Columbus holds the second wild-card spot in the Eastern Conference with 87 points. It is just two points behind third-place Philadelphia in the Metropolitan Division and a point back of Detroit, which owns the first wild-card spot.

Websites that assign percentages to the probability of a team making the postseason say the Blue Jackets have the inside track. But coach Todd Richards isn't buying that.

"I don't listen to what the mathematicians are saying," he said. "It's always about the next game. We've got to find wins. We've got to get points. We need to focus on what we can control, and that's our next game."

To earn the franchise's second postseason trip in its 13 seasons, the Blue Jackets must survive four games in four cities over the span of 99 hours.

"We have to take care of business and work with the hand that we're dealt," defenseman Dalton Prout said. "We're going to do the best that we can and be positive with the whole situation."

There is plenty on the line for Phoenix (36-28-14) as well. The Coyotes are mired in an 0-2-2 slide and are one point behind Dallas for the West's final wild-card spot.

Phoenix has totaled four goals during the skid.

"Games are a lot tighter now," coach Dave Tippett said. "The start of the season, you see everybody is playing a little looser. Now you see every game is so important, goals are hard to come by."

The Coyotes have also gone 0-3-1 in their last four visits to Columbus, and they fell 2-0 at home to the Blue Jackets on Jan. 2.

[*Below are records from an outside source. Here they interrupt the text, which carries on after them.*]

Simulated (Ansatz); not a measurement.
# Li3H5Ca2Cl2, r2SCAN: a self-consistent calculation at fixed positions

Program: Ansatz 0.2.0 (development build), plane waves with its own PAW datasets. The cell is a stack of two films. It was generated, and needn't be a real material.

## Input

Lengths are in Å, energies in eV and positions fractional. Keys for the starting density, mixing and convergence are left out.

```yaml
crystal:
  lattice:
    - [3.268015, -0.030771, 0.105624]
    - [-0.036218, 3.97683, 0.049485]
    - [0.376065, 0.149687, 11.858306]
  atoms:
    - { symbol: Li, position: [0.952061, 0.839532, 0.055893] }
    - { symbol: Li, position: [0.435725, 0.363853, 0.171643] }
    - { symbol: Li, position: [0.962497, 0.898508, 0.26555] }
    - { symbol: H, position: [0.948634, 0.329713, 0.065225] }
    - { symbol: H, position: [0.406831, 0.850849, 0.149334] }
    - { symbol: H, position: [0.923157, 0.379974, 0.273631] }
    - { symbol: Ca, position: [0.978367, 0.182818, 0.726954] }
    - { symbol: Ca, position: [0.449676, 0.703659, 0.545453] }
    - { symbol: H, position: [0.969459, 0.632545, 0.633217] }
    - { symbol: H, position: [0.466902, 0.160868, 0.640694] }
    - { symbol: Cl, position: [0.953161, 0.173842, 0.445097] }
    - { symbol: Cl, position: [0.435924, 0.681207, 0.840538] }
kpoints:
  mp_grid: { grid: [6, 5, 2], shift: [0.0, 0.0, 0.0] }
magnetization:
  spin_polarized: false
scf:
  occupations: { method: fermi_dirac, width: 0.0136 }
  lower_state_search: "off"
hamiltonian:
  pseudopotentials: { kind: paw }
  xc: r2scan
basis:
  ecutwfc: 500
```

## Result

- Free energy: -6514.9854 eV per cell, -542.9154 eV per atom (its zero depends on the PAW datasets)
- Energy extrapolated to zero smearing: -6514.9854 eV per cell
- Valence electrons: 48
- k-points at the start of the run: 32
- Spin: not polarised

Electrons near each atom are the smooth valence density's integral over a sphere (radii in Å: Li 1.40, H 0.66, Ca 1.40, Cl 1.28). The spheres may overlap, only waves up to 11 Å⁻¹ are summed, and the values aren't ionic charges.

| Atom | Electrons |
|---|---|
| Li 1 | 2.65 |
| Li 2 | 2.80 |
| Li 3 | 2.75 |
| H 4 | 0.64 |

Curtis McElhinney made 34 saves in that contest but Sergei Bobrovsky figures to get the start after notching his fifth shutout in Sunday's 4-0 victory over the New York Islanders. Bobrovsky made 39 saves the last time he saw the Coyotes in a 1-0 shootout home win March 16, 2013.

"They've kind of based their identity on just being a real working group and solid goaltending and that's what we expect to see," Tippett said.